Daniel-Liu-c0deb0t / triple_accel

Rust edit distance routines accelerated using SIMD. Supports fast Hamming, Levenshtein, restricted Damerau-Levenshtein, etc. distance calculations and string search.
MIT License
103 stars 13 forks source link

Implement Jaccard index? #2

Closed luizirber closed 4 years ago

luizirber commented 4 years ago

Hi @Daniel-Liu-c0deb0t!

I didn't dig down too much into the codebase, but I wonder if there is interest in adding a Jaccard index function (as described in Faster Population Counts Using AVX2 Instructions. The implementation from the paper is at https://github.com/CountOnes/hamming_weight/blob/1dd7554c0fc39e01c9d7fa54372fd4eccf458875/src/avx_jaccard_index.c and while it is a bit heavy on the macros I think it could be translated using the infra you already have in triple_accel?

(This would be incredibly useful for me, so I can start looking deeper into it if you're also interested =])

Daniel-Liu-c0deb0t commented 4 years ago

Hey @luizirber, I think it would be a bit difficult to integrate Jaccard distance into the current codebase, since it is mainly adapted for the Levenshtein distance calculation. It would likely be easier to make a separate crate for Jaccard index. I considered this feature before, but I thought it would be better to only focus on edit distance. Additionally, I'm current too busy with other projects to implement it. Sorry. Eventually, I would likely implement SIMD popcount in Rust in a separate project, since I don't believe anyone has done it yet and its very useful. If you have time to look into it, then I think it shouldn't be too hard to get a Rust port, as the code is not too long. The dense macros are just to make it work on multiple platforms.

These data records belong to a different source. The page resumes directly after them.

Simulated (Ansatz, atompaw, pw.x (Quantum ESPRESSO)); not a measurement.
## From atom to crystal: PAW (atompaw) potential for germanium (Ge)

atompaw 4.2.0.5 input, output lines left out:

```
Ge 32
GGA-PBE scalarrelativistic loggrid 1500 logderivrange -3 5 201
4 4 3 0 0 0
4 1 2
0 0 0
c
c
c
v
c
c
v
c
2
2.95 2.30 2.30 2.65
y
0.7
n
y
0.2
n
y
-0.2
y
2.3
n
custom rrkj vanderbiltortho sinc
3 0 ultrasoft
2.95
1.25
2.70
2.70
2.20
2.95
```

luizirber commented 4 years ago

No problem =]

Daniel-Liu-c0deb0t commented 4 years ago

Hey @luizirber, I am interested in implementing an SSE/AVX popcount routine in another project: https://github.com/natir/nuc2bit. Perhaps you can use the code (when I am done) to implement a Jaccard distance function?

luizirber commented 4 years ago

Sounds great, and happy to see you working with Pierre =]

Daniel-Liu-c0deb0t commented 4 years ago

Hey, I wrote up a quick popcount implementation here using the shuffle-based algorithm. For Jaccard distance, you are going to have to modify the code to AND and OR the vectors before applying internal_popcount, in the innermost loop.

I haven't thoroughly benchmarked my implementation since I just finished it, but it should be pretty fast.